Friday, September 7, 2012

Hight, heiti, háte, heisse

 "'What are your names?'
Rolf answered: 'Rolf hight I.'"
-Allen French, The Story of Rolf and the Viking Bow.

Rolf is a fictional young man living in 11th century Iceland. I have long loved this book, and today I came upon the word "hight" while researching related topics. Though its meaning was obvious, it always intrigued me:

"Hight" is an English verb meaning "to call/name," and "to be called/named." It is an archaic term, meaning it is no longer in general use, but people understand it when found in written text.
Sources:
"Hight" in Wiktionary,
"Archaic" in Wiktionary

This word, not surprisingly, sounds remarkably similar to these phrases meaning "my name is":

Icelandic:
ég heiti...
(yerch* hey-te) *ch as in Loch.

Old English:
íċ háte...
(eech ha*-te) *long a, as in "father."

German: Ich heisse...
(eesh/eek high-se)



Legends - a retelling of history

"Look to the past, learn for the future." This was our motto in American Girl's Club.

 "Legends are lessons. They ring with truth." -Queen Elinor, in Brave (a Pixar-Disney film)

"'Haflings!' laughed the Rider that stood beside Eomer. 'Haflings! But they are only a little people in old songs and children's tales out of the North. Do we walk in legends or on the green earth in the daylight?'
'A man may do both,' said Aragorn. 'For not we but those who come after will make the legends of our time.'" - J.R.R. Tolkien, The Two Towers

Based on fact, legends reflect reality as it was, and sometimes as it is.

Learn from legends or else "History repeats itself." 

Tuesday, September 4, 2012

Brave - Transformations to Transform Fate

Brave has a rather unusual plot line -for a movie.

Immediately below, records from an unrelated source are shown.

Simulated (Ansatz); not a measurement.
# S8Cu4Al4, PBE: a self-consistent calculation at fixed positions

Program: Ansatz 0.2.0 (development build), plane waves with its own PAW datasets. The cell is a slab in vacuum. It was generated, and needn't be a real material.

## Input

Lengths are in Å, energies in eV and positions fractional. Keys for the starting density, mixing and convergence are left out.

The story that most reminds me of this plot line appears, interestingly enough, in The Little House on the Highland series. These are stories about Laura Ingalls Wilder's great-grandmother, Martha, who grew up in Scotland. In a tale that little Martha supposedly heard as a child, a girl is supposed to marry a man she doesn't love at the order of her father. She runs off to the church in despair and overhears two mice talking about her.  One says to the other that what she really needs is such and such a fix. She takes their words to heart and performs the spell, then she goes home to bed. The next morning, her wedding day, the detested suitor arrives. She appears, to the surprise of all, with the head of dog. The suitor begins to rail at her father for cheating him and says he won't have her. Meanwhile the man she loves arrives and he takes her in his arms despite her dog's head. Her head turns back to normal and she weds the man she loves and who truly loves her.

Like Brave, the spell worked an unexpected animal transformation but in the end, the desired outcome arrives. It just arrives in a way no one thought it would, via their reactions to the transformation.